Mary’s link with Dundee is tenuous, but she does have a plaque here, in South Baffin
Street. She was the daughter William Godwin and Mary Wollstonecraft, two of London’s most famous radical writers. Her mother died in childbirth and her father re-married. Mary did not get on with her stepmother, Mary Jane Clairemont, and her health was poor; she needed a break from London. so at 14 she was sent on the packet Osnaburgh to Dundee to stay with family friends, the Baxters. They were jute magnates and had a big house called ‘The Cottage’ on Ferry Road. Mary was described as ‘precocious and intellectual’.
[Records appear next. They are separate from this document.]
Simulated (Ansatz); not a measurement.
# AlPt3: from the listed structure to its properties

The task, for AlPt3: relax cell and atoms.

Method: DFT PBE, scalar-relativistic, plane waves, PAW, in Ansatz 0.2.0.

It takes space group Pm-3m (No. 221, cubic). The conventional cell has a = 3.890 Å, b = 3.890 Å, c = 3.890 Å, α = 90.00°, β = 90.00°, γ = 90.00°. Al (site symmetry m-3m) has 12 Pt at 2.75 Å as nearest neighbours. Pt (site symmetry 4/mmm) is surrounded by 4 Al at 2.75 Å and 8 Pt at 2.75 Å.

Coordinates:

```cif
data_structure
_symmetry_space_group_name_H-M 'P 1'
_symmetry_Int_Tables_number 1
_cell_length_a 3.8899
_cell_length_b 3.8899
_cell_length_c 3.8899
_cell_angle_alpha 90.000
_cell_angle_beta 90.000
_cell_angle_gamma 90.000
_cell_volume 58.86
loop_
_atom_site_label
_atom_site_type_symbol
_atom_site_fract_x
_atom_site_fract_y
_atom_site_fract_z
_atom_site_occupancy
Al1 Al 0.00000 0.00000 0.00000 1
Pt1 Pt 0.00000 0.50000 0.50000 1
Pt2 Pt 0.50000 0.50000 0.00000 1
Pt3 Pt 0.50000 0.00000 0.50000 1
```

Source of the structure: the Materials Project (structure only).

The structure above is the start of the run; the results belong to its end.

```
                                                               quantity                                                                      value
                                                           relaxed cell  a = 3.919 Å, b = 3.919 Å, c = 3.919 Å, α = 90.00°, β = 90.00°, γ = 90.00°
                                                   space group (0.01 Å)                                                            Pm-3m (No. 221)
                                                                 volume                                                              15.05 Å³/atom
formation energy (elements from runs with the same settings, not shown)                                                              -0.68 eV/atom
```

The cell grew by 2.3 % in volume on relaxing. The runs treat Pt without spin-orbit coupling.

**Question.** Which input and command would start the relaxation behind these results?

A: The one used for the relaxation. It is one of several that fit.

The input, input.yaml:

“I lived principally in the country as a girl, and passed considerable time in Scotland. I made occasional visits to more picturesque parts; but my habitual residence was on the blank and dreary northern shores of the Tay, near Dundee. Blank and dreary on retrospection I call them; they were not so to me then. They were the eyry of freedom, and the pleasant region where unheeded I could commune with the creatures of my fancy. It was beneath the trees of the grounds belonging to our house, or on the bleak sides of the woodless mountains near, that my true compositions of the airy flights of my imagination, were born and fostered “
It is said that Dundee inspired the setting for Mary’s famous novel Frankenstein. In 1814 Mary finally returned to London. She had known Percy Bysshe Shelley as a schoolgirl, now a young woman she met him again and they were instantly attracted. They eloped in July. Thereafter, the letter she sent to Isabel Baxter received only a nasty letter from Isabel’s fiancé; it was only after Percy’s death in 1822 that they became friends again.